The famous Caravaggio painting is a useful starting place.  Also useful is the Christofano Allori painting, with Judith fully robed, carrying around a head, as another woman (her loyal if slightly reluctant maid, Abra) looks on.  Judith looks at us; Abra looks at Judith.  One senses that the two women are having two different experiences of the same event; different points of view are useful.  The Michelangelo screen is equally provocative, again with men and women looking at the same thing, seeing two different things.  The actual act of violence, captured by Artemesia Gentelischi, again shows one woman acting, another―with horror and compassion―observing.  Gustav Klimt’s portrait of Judith at peace, holding the head of a man, has to put fear and comfort (both, not either) in the hearts, differently, of men and women.  With one breast bared, there is not the least suggestion of sexual excitement in the violence, even though this topic is clearly in the minds of most who listen to an ordinary sermon.

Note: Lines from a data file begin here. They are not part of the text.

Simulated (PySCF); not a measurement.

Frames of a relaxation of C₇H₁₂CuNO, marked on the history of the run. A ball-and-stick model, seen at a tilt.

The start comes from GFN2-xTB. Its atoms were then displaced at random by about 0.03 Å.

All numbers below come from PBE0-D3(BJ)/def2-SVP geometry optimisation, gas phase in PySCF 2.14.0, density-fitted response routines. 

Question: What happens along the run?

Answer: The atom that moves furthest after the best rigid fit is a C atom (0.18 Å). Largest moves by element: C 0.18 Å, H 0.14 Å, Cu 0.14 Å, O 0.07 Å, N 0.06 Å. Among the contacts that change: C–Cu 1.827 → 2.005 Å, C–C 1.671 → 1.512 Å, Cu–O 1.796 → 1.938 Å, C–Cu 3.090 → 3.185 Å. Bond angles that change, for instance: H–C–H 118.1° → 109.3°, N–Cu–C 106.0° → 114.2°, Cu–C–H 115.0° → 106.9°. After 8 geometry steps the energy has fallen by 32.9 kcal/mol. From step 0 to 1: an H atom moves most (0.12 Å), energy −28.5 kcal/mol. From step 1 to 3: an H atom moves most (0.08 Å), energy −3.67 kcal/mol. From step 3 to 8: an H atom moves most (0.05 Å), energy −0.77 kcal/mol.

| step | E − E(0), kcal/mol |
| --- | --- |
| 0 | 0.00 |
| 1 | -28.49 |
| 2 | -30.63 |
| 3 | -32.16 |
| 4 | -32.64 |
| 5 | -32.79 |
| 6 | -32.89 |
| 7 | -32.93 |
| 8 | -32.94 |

I have often been moved by the argument made by Susan Brownmiller, early in the anti-rape movement.  She said that rape would decrease if we got more women cops, not just because they would be more kind to women victims, but also because women carrying guns would give women the power they needed to be less victimized.  Likewise in domestic violence.  I have often argued for bodybuilding in women who are being abused.  I know that is crazy and that strength in women might just get them killed.  We will never be as strong as men.  But we could be stronger.

Where do we stop?  The powerless need to get stronger, meaner, tougher, more serious, and more disruptive. That’s what I think.  Do we need to behead our enemies?  Shoot them with 42 bullets?  Torture them with sleep deprivation?  Maybe, maybe not.

Sermonizing to ourselves about the importance of aggressive nonviolence is good, only if it makes us stronger, meaner, tougher, more serious, and more disruptive.  If it quiets down our rage, it is not good.  Amen.

 

Further reading on Judith:

  • J.H. van Henten, "Judith as Alternative Leader. A Rereading of Judith 7-13", A Feminist Companion to Esther, Judith and Susanna (The Feminist Companion to the Bible 7; Sheffield Academic Press,1995)

  • Amy-Jill Levine, “Sacrifice and Salvation: Otherness and Domestication in the Book of Judith,” A Feminist Companion to Esther, Judith and Susanna (The Feminist Companion to the Bible 7; Sheffield Academic Press,1995)

 

Reflections on Non-Violence
By Jill Williams

It is a wise man who advocates non-violence to his enemies.
~ Anonymous


I get tired and frustrated when I hear white middle class people extol the virtues of non-violence.  Most of us invoke Gandhi and King when we preach on the topic, with the absolutely noble intention of advocating for an end to the war in Iraq.  What I know about Gandhi and King leads me to believe that they would also advocate an end to that war (and would have advocated for not starting the war in the first place).  But to conflate advocacy for ending an unjust war with a call for oppressed people not to defend themselves against their oppressors is to ignore the power differentials between the government, military, and business interests of the most powerful country in the world and those who have been victimized by this same country―both domestically and internationally―and everything it represents.

I remember regular arguments with an ex-boyfriend on this topic.  He is such a strong advocate of non-violence that he has a tattoo of a broken automatic rifle and a dove on his upper arm.  I was frustrated with the way he glibly lumped everyone who would practice violence of any kind―from governments who would engage in pre-emptive military strikes for the purpose of gaining control over oil reserves to individuals who would arm themselves to try to defend their families against lynch mobs―and summarily dismiss all of their decisions as similarly unethical.  One day near the end of my relationship with this man, an AWOL U.S. soldier struck up a brief conversation with me on the subway and subsequently tracked me down at work and proceeded to make a few somewhat threatening calls to my office.  When I told my then-boyfriend about the calls, he was upset and urged me to carry mace and to take a self-defense course.  In the meantime, he said, "Kick him in the balls if he approaches you on the street."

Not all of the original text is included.